Friday, 3 September 2010

The Pope's Gaff.

Thursday 2nd September.
Last day in the Rome and with late afternoon transfers to consider I stayed in and around the Vatican this morning wandering the hundreds of rooms, palaces, chapels with the thousands of other visitors, sometimes piggy backing onto a guided tour, sometimes moving alone. It's an incredible collection but it's so sumptuous and there's so much that it's inevitable that most of it goes by unnoticed. Still I spent a good deal of time in the Galleria delle Carte Geografiche looking at the beautiful regional maps painted onto the walls by Ignazio Dante and I enjoyed the Raphael rooms - particularly playing spot the philosopher on the star studied School of Athens fresco.

The suggested tour worms it's way mysteriously around the buildings bringing you closer and closer to the Sistine Chapel - always, it seems, a suite of rooms away - until eventually you're led up a set of stair and funnelled into the room.
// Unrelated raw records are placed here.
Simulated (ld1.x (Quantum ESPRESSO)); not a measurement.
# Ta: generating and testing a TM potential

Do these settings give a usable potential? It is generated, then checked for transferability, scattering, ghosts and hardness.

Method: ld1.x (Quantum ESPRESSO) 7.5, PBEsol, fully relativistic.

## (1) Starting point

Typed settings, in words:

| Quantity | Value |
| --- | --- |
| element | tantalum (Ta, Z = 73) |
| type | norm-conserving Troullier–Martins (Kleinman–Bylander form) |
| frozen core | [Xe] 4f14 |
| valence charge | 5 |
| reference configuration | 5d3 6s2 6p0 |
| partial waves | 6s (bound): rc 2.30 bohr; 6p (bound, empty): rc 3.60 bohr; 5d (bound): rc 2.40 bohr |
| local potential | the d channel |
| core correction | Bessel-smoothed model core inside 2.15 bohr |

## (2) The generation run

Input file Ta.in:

Truth be told I was a bit underwhelmed and unconnected. It was packed, as noisy as a train station and cavernous. I found no space to imagine the quiet contemplations that must have occurred here, the election of centuries of Popes, the decisions effecting millions of people. It had all the intimacy of Disneyland.

Went for a coffee on the terrace and looked across the Vatican grounds - shimmering and manicured like an exclusive golf club - before going to visit the crypt of St Peters, where all the Popes are buried alongside the convert Queen Catherine of Sweden and the last of the Stuarts - the unrecognised James III.

Soon it was time to be heading for home, but first I climbed to the Cupola of the basilica for one final 360 degree look over the eternal city. Muffled traffic, streams of pilgrims and tourists following their hearts and umbrellas across the square, the deep set Tiber, the ancient ruins and beyond the seven hills. Stunning really.

Since I got here I've been reading a lot of travellers tales Dickens, Goethe, Ruskin, Zola, Shelley, Woolf all wrote vividly about their time here - but my favourite description comes form Gogol.

'Rome. What air! It seems that when you inhale through your nose at least seven hundred angels will fly in your nostrils.'

It's the one I'll take home with me.